For months, Britain’s corporate media gave extraordinary airtime to Nigel Farage and Reform UK with little of the rigorous scrutiny routinely directed at other political parties. Now, as serious questions begin to mount around Reform’s conduct, finances, internal culture and policy contradictions, many of the same broadcasters are suddenly claiming they “cannot find” Farage or senior Reform figures to question them.
The public has every right to ask, “Where was this urgency before the election?”
Viewers watched Reform representatives appear relentlessly across outlets such as BBC News and Sky News in the run-up to May’s local elections. Farage, Richard Tice, Zia Yusuf and a revolving cast of Reform spokespeople seemed permanently booked onto panel shows, debate programmes and rolling news coverage. Yet despite repeated appearances, meaningful interrogation was often absent.

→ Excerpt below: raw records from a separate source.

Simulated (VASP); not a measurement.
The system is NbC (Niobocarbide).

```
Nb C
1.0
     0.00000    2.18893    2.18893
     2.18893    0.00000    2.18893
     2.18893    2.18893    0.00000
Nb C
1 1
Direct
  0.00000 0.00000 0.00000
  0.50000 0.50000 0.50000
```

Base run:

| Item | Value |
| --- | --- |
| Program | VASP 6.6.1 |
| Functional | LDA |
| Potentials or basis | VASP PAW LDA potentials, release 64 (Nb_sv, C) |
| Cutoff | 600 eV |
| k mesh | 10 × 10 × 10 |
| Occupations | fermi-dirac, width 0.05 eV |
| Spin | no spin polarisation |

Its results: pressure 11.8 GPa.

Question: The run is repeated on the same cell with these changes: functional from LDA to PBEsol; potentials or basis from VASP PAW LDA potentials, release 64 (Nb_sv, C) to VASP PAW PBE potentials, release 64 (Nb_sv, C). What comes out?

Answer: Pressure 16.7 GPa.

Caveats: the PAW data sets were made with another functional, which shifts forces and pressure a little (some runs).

Listen to the journalist saying we cannot find him to scrutinise him, but you had Reform on BBC and Sky News nearly every day up until the May election and you never scrutinised them once. Now Reform are hiding because they know they cannot really get out of the scrutiny waiting… pic.twitter.com/xvtFn2fLue
— Chris (#Scandal still NO Justice PO GF WR) (@Chrisviews43) May 19, 2026
Questions many voters wanted answered — around funding, policy costings, inflammatory rhetoric, or Farage’s commitment to constituency responsibilities — were rarely pursued with any sustained seriousness. Critics point in particular to Farage’s repeated explanations for not holding Friday surgeries, something considered routine for most MPs serving constituents. Had journalists pressed harder at the time, perhaps they would not now be complaining about difficulties locating him.
The claim that Reform figures are somehow impossible to reach also stretches credibility. This was a party holding highly publicised conferences and media events with remarkable frequency only months ago. Political correspondents, including high-profile interviewers like Beth Rigby, were present at stunt launches, rallies and press events across the country. Cameras were always there when Reform wanted exposure. Serious accountability, however, was far less visible.
Now the media narrative appears to have shifted from amplification to helplessness. Journalists openly state that Reform leaders are avoiding interviews or refusing scrutiny, while simultaneously presenting themselves as powerless observers unable to challenge that strategy. To many viewers, that explanation rings hollow.
The frustration among sections of the public has been building for months. Audiences repeatedly questioned why Reform was receiving such disproportionate exposure without equivalent challenge. Nevertheless, broadcasters continued platforming the party heavily, often framing Farage as a prime minister-in-waiting while failing to rigorously test his claims and record.
Today, Reform’s reduced visibility raises another uncomfortable question for the media establishment: did relentless exposure help build a political phenomenon that was never properly examined in the first place?
As scrutiny finally begins to arrive, critics argue it may already be far too late.